The Mount Rushmore of Sherlock Holmes . . . who would be on it?
To my mind, the big four are obvious: Gillette, Rathbone, Brett, and Cumberbatch.
But, like all points of view, it matters very much where you stand, geographically, or in time. Were I born in Russia, I might have a slightly different view. Were I born this year instead of decades ago, my perspective would be vastly different. But, as it is, those are my four. Here's why:
William Gillette, I'm taking on faith and documentation. I doubt his acting would be palatable to modern viewers -- as the first actor to do a famous Sherlock having been a stage actor without the full benefits of film or videotape, we'll never know exactly how he did it -- but he definitely left his mark, on audiences and the legend.
Basil Rathbone was almost the opposite of Gillette -- the first film Sherlock whose work became "sticky" and got showing after showing after showing after showing. Sure, there were film and TV Sherlocks before him and after him. Sure, many a Sherlockian has their odd favorite unknown to the general public. But for all their flaws, Rathbones films were rewatchable, rerunnable, and just kept on coming before we made it to the digital era. Rathbone probably has more written about him than any other Sherlock before the internet.

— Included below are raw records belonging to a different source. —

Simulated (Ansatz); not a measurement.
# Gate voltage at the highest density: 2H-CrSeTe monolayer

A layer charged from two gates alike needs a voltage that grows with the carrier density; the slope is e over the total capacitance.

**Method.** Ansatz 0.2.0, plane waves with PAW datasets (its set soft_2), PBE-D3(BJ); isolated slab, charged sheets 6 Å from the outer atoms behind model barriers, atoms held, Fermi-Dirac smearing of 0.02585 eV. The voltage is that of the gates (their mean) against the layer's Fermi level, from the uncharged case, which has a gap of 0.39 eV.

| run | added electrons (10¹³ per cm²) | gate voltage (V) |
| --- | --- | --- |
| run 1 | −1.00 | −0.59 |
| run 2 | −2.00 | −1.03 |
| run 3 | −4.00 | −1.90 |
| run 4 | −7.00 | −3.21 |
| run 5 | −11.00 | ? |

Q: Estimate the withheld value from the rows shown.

Jeremy Brett. Among my choices, I feel like Brett is the most time-fragile. His fans are devoted, he had the benefit of the most Canon-loyal adaptations ever, and Jeremy Brett was the climax of pre-internet Sherlocks in a way. But Brett's Sherlock never became the big hit outside of Sherlock Holmes fandom that he was within it. Will the passing years hold his current status? Or will he become a Norwood, a Cushing, or Howard? I look at Gillette, Rathbone, and the next guy, and I have to wonder.
Benedict Cumberbatch is new, yes, and pooh-poohed by many an elder Sherlockian. But this week alone we saw one more Cumberbatch Sherlock parody on The Pete Holmes Show and a massive Russian dance tribute to BBC Sherlock. He inspired a brand new fandom outside of the old Holmes circles, a large energetic fandom, converting many a non-Sherlockian to Sherlockian status. And even more interesting, Cumberbatch eclipsed a major, already popular actor who came out with some very popular Sherlock Holmes feature films at the same time. He became the next actor to risk typecasting as he rose to iconic Holmes status the way Rathbone did.
Time will tell. Even Mount Rushmore's four massive heads were based on choices from a single point in time, so they have their disputable qualities as well, especially with the newest guy. But the monument still stands. And were we to build our own Mount Rushmore today, I have to think that the four guys above would be the four the greater number would choose.